Ang Lee’s “Taking Woodstock” was just screened here in Cannes this afternoon and the reaction as the end credits rolled was polite applause. This was, I thought, supposed to be one of the movie-events of the festival, a near-transformative experience–I expected the earth to move. Ang Lee happens to be one of only two American filmmakers presenting in Cannes, and his association with James Schamus of Focus Features has become something of a legend (Schamus also wrote the screenplay). But “Taking Woodstock” is, sadly, a disappointment.

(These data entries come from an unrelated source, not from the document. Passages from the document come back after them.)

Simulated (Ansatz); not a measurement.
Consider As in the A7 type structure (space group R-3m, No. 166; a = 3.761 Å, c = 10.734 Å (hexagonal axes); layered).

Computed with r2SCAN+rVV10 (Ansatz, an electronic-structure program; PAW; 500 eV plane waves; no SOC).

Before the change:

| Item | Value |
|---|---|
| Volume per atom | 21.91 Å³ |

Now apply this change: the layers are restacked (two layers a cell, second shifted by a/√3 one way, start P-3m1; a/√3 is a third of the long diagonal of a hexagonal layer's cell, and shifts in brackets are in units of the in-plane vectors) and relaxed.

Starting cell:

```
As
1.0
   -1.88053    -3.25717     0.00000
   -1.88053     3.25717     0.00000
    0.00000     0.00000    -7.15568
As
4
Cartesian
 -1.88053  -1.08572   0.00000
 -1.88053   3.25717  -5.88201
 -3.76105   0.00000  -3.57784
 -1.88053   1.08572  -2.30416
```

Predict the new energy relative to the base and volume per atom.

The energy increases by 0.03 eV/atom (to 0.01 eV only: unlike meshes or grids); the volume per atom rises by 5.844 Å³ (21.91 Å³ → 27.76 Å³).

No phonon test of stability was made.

Lee never quite rises above the mundanities of both the good and the bad of Woodstock, and the family story which sits squarely in the middle of his film is forgettable at best. What happened, I wonder, to Ang Lee’s vision? Did he think history and our fond reminiscences of Woodstock would be the engine that drives his film? Woodstock likely had little to offer in terms of plot and action (take a space brownie, boogey in the mud, drop acid, slide down a muddy slope), but what little there was Lee avoided exploiting altogether, opting instead to tug at our heart’s strings and lay the passions of family acrimony on thick. The two stories, of one family’s survival and the other the concert of all concerts, are somehow kept disconnected from one another, leaving us to wonder why taking woodstock feels so hollow and pointless.
Let’s try and put things into perspective. While it was an extraordinary event Woodstock did not make history: history made Woodstock. The three-day concert was the most tangible manifestation of a youth movement, the culmination of a generation’s befuddled (and befuddling) search for truth which was also its undoing. But the way Ang Lee used Woodstock, the pre-concert preparations and the concert itself, to tell the more personal story of how deals were brokered and a community split up over it, falls flat. There are some funny and touching moments, of course, as Elliot Tiber (played by Demetri Martin) negotiates the use of the land with a concert promoter to ensure the concert can take place on the township’s grounds and his family life is soon completely eclipsed by the hippie invasion. But I found myself squirming uncomfortably in my seat and looking at my watch.
The story behind Woodstock, which Lee reconstituted more or less faithfully, goes like this. Elliott, a closeted gay man who’s left his interior decorating job in the Village, returns to his parents’ upstate New York home one summer to help out with their failing motel business. Their financial woes are growing as the family’s business slowly comes to a halt (the infrastructure in an awful state of disrepair and vacancies are high). When Elliott, who runs the town’s ‘chamber of commerce’ hears that Walkill, the next town over, just voted against a major music concert taking place in their township. Elliott seizes the opportunity at revitalizing his neighborhood and hopefully help his parents out of dire straits. But Lee’s examination of this family’s travails is pedestrian and uninspiring. It’s as if he is expecting the bewitching effect of the Woodstock experience to fuel plot lines and character development and for us to go gladly along for the ride.
But it’s not that easy, and God knows I was a willing participant having enjoyed Lee’s films in the past. The film sputters forward and as soon as the novelty of kids gliding around in the mud wore off, things fizzle quickly. Lee carelessly veers off into overtly sentimental territory, the kind that literally makes my skin crawl. Towards the end of the film Elliott’s dad, a hardened and tough-minded immigrant from Europe (the type who survived the pogroms and escaped Nazi Germany) announces that he felt like he was dying up to now and now feels changed by the experience and is alive, once again.
I hope that time will be kinder to Ang Lee and that his film will find more supporters than detractors. After all, Lee’s attention to details and production values obviously make for some serious entertainment. But watching blissful people swirling in mass hysteria can only be fun for so long. Maybe exposing the negotiations, small-town drama and family rancor against such a legendary concert was a project that was doomed from the start. I just know that all I’ll want to do when I go back to New York City will be to watch “Gimme Shelter” again, one more time.